Blurb about John Thain, the former CEO of Merrill Lynch, from “Too Big To Fail”…
“In his junior year at MIT, when he interned at Proctor and Gamble, he made a simple but highly significant observation of an assembly line he was supervising. The workers were making Ivory soap, and whenever technical problems forced the line to come to a halt, they would wait for it to start up again before getting back to work. The college boy persuaded the workers that there was no reason to stop – they could keep making soap and stack the boxes on the side until the line came back on. That way their bonuses, which were based on production, would not be affected.”

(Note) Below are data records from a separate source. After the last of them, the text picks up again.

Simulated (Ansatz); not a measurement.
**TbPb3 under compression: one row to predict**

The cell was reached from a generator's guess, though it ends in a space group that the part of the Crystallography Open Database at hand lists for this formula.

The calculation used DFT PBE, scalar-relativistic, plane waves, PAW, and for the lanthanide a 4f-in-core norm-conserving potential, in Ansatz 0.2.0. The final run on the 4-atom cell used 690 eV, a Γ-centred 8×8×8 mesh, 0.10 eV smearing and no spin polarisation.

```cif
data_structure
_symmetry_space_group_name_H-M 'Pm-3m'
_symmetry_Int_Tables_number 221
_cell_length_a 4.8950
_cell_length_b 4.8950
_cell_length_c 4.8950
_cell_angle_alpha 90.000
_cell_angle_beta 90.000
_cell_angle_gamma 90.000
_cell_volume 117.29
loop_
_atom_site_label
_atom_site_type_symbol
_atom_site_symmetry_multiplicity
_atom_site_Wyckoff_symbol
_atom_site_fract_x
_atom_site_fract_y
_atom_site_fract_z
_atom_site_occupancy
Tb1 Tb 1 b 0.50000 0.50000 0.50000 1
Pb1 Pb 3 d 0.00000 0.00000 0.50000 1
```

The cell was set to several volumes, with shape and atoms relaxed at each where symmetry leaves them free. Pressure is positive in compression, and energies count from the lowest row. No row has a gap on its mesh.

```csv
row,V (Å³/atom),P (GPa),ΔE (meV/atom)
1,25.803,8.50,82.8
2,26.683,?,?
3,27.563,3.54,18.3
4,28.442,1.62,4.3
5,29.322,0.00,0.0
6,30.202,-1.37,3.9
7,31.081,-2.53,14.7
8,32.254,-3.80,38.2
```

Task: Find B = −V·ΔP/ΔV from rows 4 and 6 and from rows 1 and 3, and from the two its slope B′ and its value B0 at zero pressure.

Ok. So…after re-reading this and having a “fist of fury” moment (as my husband calls them as I really do shake my fist in the air in fury) at the pure unbelievableness of it, I asked myself so it took this boy genius from MIT to convince these workers, whose bonuses were based ON PRODUCTION, to keep making soap and simply stack the boxes to the side until the assembly line was working again so they could load them up? Really? THIS is what the heck people do when left to their own devices? And there was clearly no better supervisor previously to instill this little nugget of wisdom.
This is the type of thing that infuriates me. Mind-boggles me. And makes me NOT sympathetic to the (typically but not always) union worker bee who feels entitled to corporate profits, lifetime pensions and health benefits and whatever else they can get. I guess businesses really do need those highly paid MBA types…that way work can still get done, and workers can make their bonuses, when the assembly line stalls.
Filing under #unfrackingbelievable
10:47 am on June 22nd, 2011
WOW! I have to read that too. We currently have a nation-wide postal strike going on in Canada.
It started out as “rolling” day strikes in certain cities but we were told that they were close to an agreement. So much for that – now weeks into it – it’s gone nation-wide.
The general public – does not support the strike.
11:05 pm on June 26th, 2011
I saw that they are still on strike but then the article asked “Do the Canadian citizens really care if they don’t have postal workers?” Oops – bad strike plan guys! Going on strike during bad economic times is so ridiculous and gross, it’s unreal. Grrr.
11:14 am on July 13th, 2011
The “plight of the downtrodden worker” mindset will never change.
I think it was more of a correction of a manufacturing process deficiency – Thain is/was an operations genius (however self-serving). Next to Den of Thieves and Barbarians at the Gate, it has become my favorite business book though it hits way too close to home. :)
9:26 am on July 14th, 2011
The downtrodden worker can kiss my arse!
Oh – I think he clearly did/notice something that was smart/helpful. I think the fact that it took him to do it and the entire set of workers and supervisors there to not do it is telling of the downtrodden worker.